Monday, May 28, 2007

Irrational Women


While walking around helping students today in my third year writing class, a boy grabbed my arm and asked me to explain a sentence from a reading sample in his textbook. I stopped, leaned in and took a look at the sentence he was pointing at:

"It is a mistake for him to use cold reasoning to overcome anything which he cannot understand in his wife."

I did a double-take, and went back and read the entire passage. Then I laughed quite hard, and the boy ended up learning a new word: sexism.

Take a look at the essay the kids in this 3rd year writing class - along with all the other 400 students in their grade, not to mention how many other schools who happen to use the same text - are reading. It's reprinted in the book after appearing on an entrance exam for Tohoku University; there's no further information to know to whom to give credit for these pearls of wisdom. To me, it sounds like something they took out of an issue of Good Housekeeping from the 50's, or some chapter on marriage from a very old life-education textbook, but it could very well have been invented out of whole cloth. What's perhaps even more amusing than the students at my school and others studying this passage, is that since it appeared on an entrance exam, past students were actually tested on this; every applicant to Tohoku that year would have had to read and answer questions on this in order to pass the exam. To take that concept a little farther: current students of Tohoku University have all certified their comprehension and assimilation of the ideas contained in this passage by very virtue of being students at the university.

And people in the US complain about biases in SAT questions!

Anyhow, it's good to see that students studying English here are being given entirely new ways to see the world (and women's proper place in it), and being equipped with the language abilities necessary to really succeed in the future (at putting women in that place).

5 comments:

Anonymous said...

I think the issue with bias in SAT questions is that certain items are unidentifiable by certain races.

For example, if you show a white student a picture of a tea cup, they will tell you it is a tea cup.

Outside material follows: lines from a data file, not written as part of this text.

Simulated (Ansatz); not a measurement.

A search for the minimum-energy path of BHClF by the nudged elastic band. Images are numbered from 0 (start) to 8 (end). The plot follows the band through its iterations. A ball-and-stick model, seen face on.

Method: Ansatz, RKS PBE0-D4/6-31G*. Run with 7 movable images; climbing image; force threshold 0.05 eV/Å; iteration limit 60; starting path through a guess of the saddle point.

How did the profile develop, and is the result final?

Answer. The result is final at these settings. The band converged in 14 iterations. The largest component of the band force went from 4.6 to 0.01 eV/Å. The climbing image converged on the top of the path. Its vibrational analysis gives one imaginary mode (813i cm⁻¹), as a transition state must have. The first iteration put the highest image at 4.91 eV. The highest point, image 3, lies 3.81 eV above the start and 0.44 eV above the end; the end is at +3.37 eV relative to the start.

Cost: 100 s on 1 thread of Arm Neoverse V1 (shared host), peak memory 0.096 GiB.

But if you show the same picture to a black student, they will tell you it is a crack pipe.

Anonymous said...

In this world of baseless PC-ness it seems like more sensible advice than 'we are all the same' appreciation of differences and adapting to them seems like a good thing to teach children.

Luke said...

While I recognize the problem with going too far in the other direction and pretending for political correctness' sake that there are no inherent differences between the sexes, I'd say that in a country that really does not respect the rights of women at all, it's not a good idea to inoculate youth with any more ideas like this, especially ones that are offered as-is without any actual documentation or scientific evidence. That is, I'm not for promoting the status quo into perpetuity, simply because it is the status quo, certainly not here where the status quo is so damaging to women. Baseless adherence to stereotypes isn't any better than "baseless PC-ness" in my view.

Particularly as the education system and culture here seem primed to further any existing gender differences by turning girls into perpetual 12 year olds, playing dress up and cooing at cute stuffed animals.

Anonymous said...

Tres feministe.

Anonymous said...

(I'm Anon from 6:32 PM, June 04, 2007)

Good points.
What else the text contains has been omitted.